Every time someone tells me they need a queue, I ask them what they're actually trying to do. About nine times out of ten, the answer is: run a job later, retry it if it fails, and make sure two workers don't run the same one at the same time. Postgres can do that.
The shape of the problem
You have tasks. You want to run them asynchronously, distribute them across N workers, retry them if they fail, and never execute the same task twice concurrently. That's it. Ninety percent of background jobs look exactly like this.

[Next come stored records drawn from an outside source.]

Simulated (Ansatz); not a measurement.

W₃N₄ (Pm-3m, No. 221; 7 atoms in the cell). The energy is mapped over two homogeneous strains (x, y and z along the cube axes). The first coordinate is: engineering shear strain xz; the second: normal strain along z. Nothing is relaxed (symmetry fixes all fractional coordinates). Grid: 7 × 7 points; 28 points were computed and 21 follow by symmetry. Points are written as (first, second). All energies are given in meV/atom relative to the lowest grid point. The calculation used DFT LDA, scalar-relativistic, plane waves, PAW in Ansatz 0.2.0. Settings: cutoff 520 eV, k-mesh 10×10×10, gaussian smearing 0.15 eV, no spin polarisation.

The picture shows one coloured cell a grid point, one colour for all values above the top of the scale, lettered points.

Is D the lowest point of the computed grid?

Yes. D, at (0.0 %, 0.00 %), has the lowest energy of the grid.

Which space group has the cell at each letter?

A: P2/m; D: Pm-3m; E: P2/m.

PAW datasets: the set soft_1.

You do not need Kafka. You probably don't need Redis. You almost certainly don't need SQS.
The whole solution
create table job (
id bigserial primary key,
payload jsonb not null,
run_at timestamptz default now(),
started_at timestamptz,
attempts int default 0
);
Then, from each worker:
begin;
select id, payload from job
where started_at is null and run_at <= now()
order by run_at
for update skip locked
limit 1;
-- do the work
update job set started_at = now() where id = $1;
commit;
FOR UPDATE SKIP LOCKED is the whole trick: it hands each worker a different row without making them step on each other. No polling loop explodes under load, no two workers pick the same job, no external dependencies.
Retries and dead letters
Add a failed_at column and an attempts counter. If attempts > 5, flag it. Show the flagged rows on a page somewhere. You now have a DLQ.
You'll know you need a real queue when Postgres tells you — not when a blog post tells you.
What about exactly-once?
If your handler is idempotent — and it should be — then "exactly-once delivery" stops mattering. Make the unit of work safe to re-run. Drop the anxiety. Go home.